Ping
My lowly two cents worth ... is, that the ancients trekked in both directions across the top, entering/leaving present day North American around both sides of present day Hudson Bay.
Some time later, some ancients trekked east/west across present day Alaska.
The preceding groups were prone to be *both* nomadic and semi-agrarian hunter-gather-er.
Other ancients were trekking north/south between present day North American and present day Central America.
These groups were prone to be less nomadic than the above groups; and these groups were more agrarian, also building longer-lasting towns and cities - many constructed on mounds (these were “the mound builders”).
The notion that any of these peoples were innocent, peace-loving agents working for old EPA regimes in order to preserve the planet for posterity ... is wrong.
When more often, they were inclined to “rub out” their enemies, though saving some as slaves and adopting fewer numbers.

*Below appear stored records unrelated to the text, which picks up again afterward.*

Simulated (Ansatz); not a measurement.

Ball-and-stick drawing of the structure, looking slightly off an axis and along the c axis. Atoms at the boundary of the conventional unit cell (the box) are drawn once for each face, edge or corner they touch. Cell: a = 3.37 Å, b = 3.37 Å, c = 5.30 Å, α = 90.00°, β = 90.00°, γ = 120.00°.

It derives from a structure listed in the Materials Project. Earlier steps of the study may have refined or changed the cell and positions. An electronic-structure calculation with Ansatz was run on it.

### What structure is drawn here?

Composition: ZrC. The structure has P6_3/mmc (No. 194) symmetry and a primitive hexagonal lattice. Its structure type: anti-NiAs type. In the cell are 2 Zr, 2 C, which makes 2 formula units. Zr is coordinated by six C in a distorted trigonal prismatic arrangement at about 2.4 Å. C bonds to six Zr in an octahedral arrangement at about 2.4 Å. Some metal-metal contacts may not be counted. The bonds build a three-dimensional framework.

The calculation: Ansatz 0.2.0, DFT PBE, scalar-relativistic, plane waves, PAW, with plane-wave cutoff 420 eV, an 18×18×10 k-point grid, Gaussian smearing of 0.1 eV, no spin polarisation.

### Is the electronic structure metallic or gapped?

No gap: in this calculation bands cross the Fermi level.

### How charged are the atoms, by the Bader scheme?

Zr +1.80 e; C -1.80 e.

I suspect that the “mound builders” became physically, relatively weaker than the more nomadic-prone (willing to hunt over great distances), which is how the “mound builders” lost many struggles between the 14th - 16th centuries ... eventually being replaced almost completely by the 17th century.
Leaving the many clans, families, and tribes encountered by settlers, starting with the 17th century.
Something like that.
Peopling is way over-rated.
How then do they account for the age of places like Monte Verde in southern Chile, a site dated to 14,000 years ago, and at the END of any possible land migration in the Americas?
No, some people had boats, probably made of whale ribs and sealskin, and hunted marine animals close along the ocean shore. Starting immediately off the coast of northwestern Asia, just north of Japan, they could have followed the coast north and eastward until reaching the Aleutians.
Once to the Aleutians, they are basically in the Americas. Continuing eastward, and then southward from the bight of Alaska, puts them off the Pacific coast of North America, a region rich in marine mammals and fish in the millions. Following these creatures, say, only a hundred miles or so a generation, which for a marine mammal hunting culture in boats is nothing, puts them at Southern Chile with 2000 years.
Of course, during the height of glaciation, the coast was many miles out to sea from where it is now, and sea levels were about 300 feet lower than today. That means most of the camp sites, fishing villages and places to butcher and dry the catch are now under water, perhaps miles off-shore.
Someone needs to look here, using sonar to spot likely places like river mouths and formerly sandy broad beaches close to woods (for fish drying and smoking camps).
The answer to anyone who talks about the surplus population is to ask him, whether he is part of the surplus population; or if not, how he knows he is not. [1925]
~~G. K. Chesterton
peopling of a continent... interesting grammar and interesting intellectual position.